TIBU, Colombia: For months, the mayor of Tibu, a Colombian town under the yoke of guerrilla violence, was forced to do his job from more than 115 kilometers (seventy-one miles) away, after receiving death threats.
Nelson Leal said that he had no choice but to leave behind a “no-man’s land” under the control of dissidents who distanced themselves from the peace deal the FARC guerrilla group inked with the government in 2016.
In March, when he had been on the job for eighteen months, rebels stopped him on a way and intimidated him in the presence of his wife, his 13-year-old son and a niece. Then they took his vehicle.
That was the incident that finally convinced Leal that he had to leave, and move to he city of Cucuta.
Prior to that bad experience, another of his sons had guns pointed at him from a motorcycle, as a warning.
But on 8 October, Leal finally returned — under heavy guard — to the town of sixty thousand, which is now playing host to long-awaited negotiations between Bogota and dissident guerrillas who call themselves the Central General Staff.
The negotiations started on Monday after a weeklong delay amid rising tensions and multiple deaths in clashes between the two sides.
Tibu is in the Catatumbo region, mainly abandoned by state security forces and heavily contested by a plethora of armed groups.
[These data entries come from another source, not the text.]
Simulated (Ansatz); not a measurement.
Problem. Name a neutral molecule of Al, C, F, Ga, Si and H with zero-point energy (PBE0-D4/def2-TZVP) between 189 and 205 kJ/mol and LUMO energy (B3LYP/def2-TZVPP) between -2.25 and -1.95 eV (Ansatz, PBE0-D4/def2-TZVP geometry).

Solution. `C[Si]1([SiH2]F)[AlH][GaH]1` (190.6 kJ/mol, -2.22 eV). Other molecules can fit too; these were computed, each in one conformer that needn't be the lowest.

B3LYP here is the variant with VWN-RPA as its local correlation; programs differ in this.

It is also the municipality with the most drug cultivation in the world, according to the United Nations data, with an area of more than 22,000 hectares planted with coca, the base ingredient for cocaine — of which Colombia is the biggest producer in the world.
Colombia’s biggest drug group active in Tibu
Apart from the EMC, Leal said, guerrillas from the National Liberation Arm, the Gulf Clan — Colombia’s biggest drug group– and Mexico’s Sinaloa cartel are also active around Tibu, close to the porous border with Venezuela.
He said that Tibu has become a no-man’s land in which the one with the weapons is the one that governs.